Christie Lee catches up with Arik Levy at the opening of his first solo exhibition "Manmade (Human) Nature" in Hong Kong.
With a predilection for giving the most quotable sound bites – a favourite includes “creation is an uncontrolled muscle” – Arik Levy is one of those rare individuals who are equally adept at art and design. One of his most recognisable artworks is perhaps Totem, a human-size glass sculpture whose multi-faceted surface reflects everything – and everyone – surrounding it. “It’s really quite amazing. The images differ from one second to the next and once past, is lost forever. Yet, they remain in our minds.” A range of his artworks is now on show at the “Manmade (Human) Nature” exhibition, which runs until May 9 at Pekin Fine Arts in Hong Kong. We find out more.
Who were your early influences?
Victor Vasarely was an important influence. To conceive of such paintings, you need to be calculating to the tee, yet don’t forget that he lived in a low-tech world. Keith Haring was another. I’m amazed by how he always manages to transform something so quickly with the simple splash of the brush.

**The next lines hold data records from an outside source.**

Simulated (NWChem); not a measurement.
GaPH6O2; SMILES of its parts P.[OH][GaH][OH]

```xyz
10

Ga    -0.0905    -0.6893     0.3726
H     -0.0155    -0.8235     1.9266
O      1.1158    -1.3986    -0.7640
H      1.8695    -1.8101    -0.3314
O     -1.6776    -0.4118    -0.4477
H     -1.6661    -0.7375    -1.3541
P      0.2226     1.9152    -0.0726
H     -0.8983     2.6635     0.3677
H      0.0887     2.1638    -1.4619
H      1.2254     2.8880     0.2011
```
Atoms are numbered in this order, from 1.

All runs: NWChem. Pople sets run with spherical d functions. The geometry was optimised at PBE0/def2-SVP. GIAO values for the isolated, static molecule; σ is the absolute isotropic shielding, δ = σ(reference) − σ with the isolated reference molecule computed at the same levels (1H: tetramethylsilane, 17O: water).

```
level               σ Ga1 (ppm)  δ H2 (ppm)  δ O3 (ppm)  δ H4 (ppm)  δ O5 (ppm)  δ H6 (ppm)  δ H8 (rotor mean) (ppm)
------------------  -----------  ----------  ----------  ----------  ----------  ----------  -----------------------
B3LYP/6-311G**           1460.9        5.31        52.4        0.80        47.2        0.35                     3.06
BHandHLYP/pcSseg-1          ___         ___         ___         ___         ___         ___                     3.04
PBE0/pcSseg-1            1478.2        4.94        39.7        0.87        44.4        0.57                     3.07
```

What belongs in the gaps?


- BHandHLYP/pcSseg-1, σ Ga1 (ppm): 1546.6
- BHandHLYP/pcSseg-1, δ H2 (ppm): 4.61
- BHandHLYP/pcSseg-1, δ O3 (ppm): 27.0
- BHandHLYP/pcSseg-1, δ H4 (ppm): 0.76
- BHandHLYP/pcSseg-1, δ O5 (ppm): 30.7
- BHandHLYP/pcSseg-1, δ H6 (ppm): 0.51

Why did you choose an apple as the subject for the two Mineralised Paintings on display?
Ah seduction. You know, the story of Adam and Eve? I mean, where else could I go with that? Everything that has to do with fruits is amazing. Everything is connected in my art, rarely is it arbitrary.
How did the dents in your Mercury series come about? I’m guessing they are also intentional…
Yes and no. Every single glass molecule has its own memory and when the glass sculpture is blown to a certain form, these molecules remember that form and try their best to stick to it. Yet, when placed near a fire, the sculpture wouldn’t be able to withstand the pressure, resulting in the dents. I say that it was also unintentional because we couldn’t control the shape of the dent.
Many of your artworks deal with the distortion and indeed, destruction of memory. Do you see memory as a burden?
Not at all! Memory is very precious to me. The problem with my family is, we’re so bad at documenting moments via photography, mostly because we had no money back in the day. As a result, we’re used to carrying all the memories in our brains, which has permitted us to dig deep into our archives wherever we were and under whatever circumstances because we were surrounded by such havoc.
Did you move a lot as a child?
Not really. I only left Israel for the States when I was 14. But even then, the sense of displacement left a huge impression on me. Politically, Israel was a very unstable state. As a kid, we were told not to touch anything lying around on the floor, because even if it looked like a toy, it might be a bomb. I’m still scared of sitting by a window in a restaurant.
Have you ever tried to document the images that appear on your Totem sculptures, as fleeting as they are?
Not really. I think part of the beauty lies in their ephemerality. Sure, it’s sad when a beautiful moment disappears, but the other side of the coin is you always have something new to look forward to.
Destruction is obviously an important theme in your art, but you also seem to be fascinated with the idea of the origin of life.
I’ve always believed that what grows above ground is a reflection of the grain, i.e. the origin of life. When I was small, my father warned that even if I were to plant a bunch of euros trees, I wouldn’t get stacks of euros. Maybe doing all this is my desire to prove him wrong (chuckles).
You seem to work a lot in contraries.
Yes, I build to break, break to build and destruct to create.
Could you tell us about Facet Pattern A1?
If you stand in front of it, you see things that you can’t see elsewhere. Despite all the different layers and depths, the picture is far from complete – you have build it up in your brain. As an artist, I’m only the facilitator. This was actually inspired by a trip I took to the tailor’s, as this is how they hang up the measurements of their clients. It’s quite fascinating every time I go, because I feel as if I’m being surrounded by hundreds of individuals, despite their not physically being there!
“Manmade (Human) Nature” runs until May 9 at Pekin Fine Arts in Hong Kong.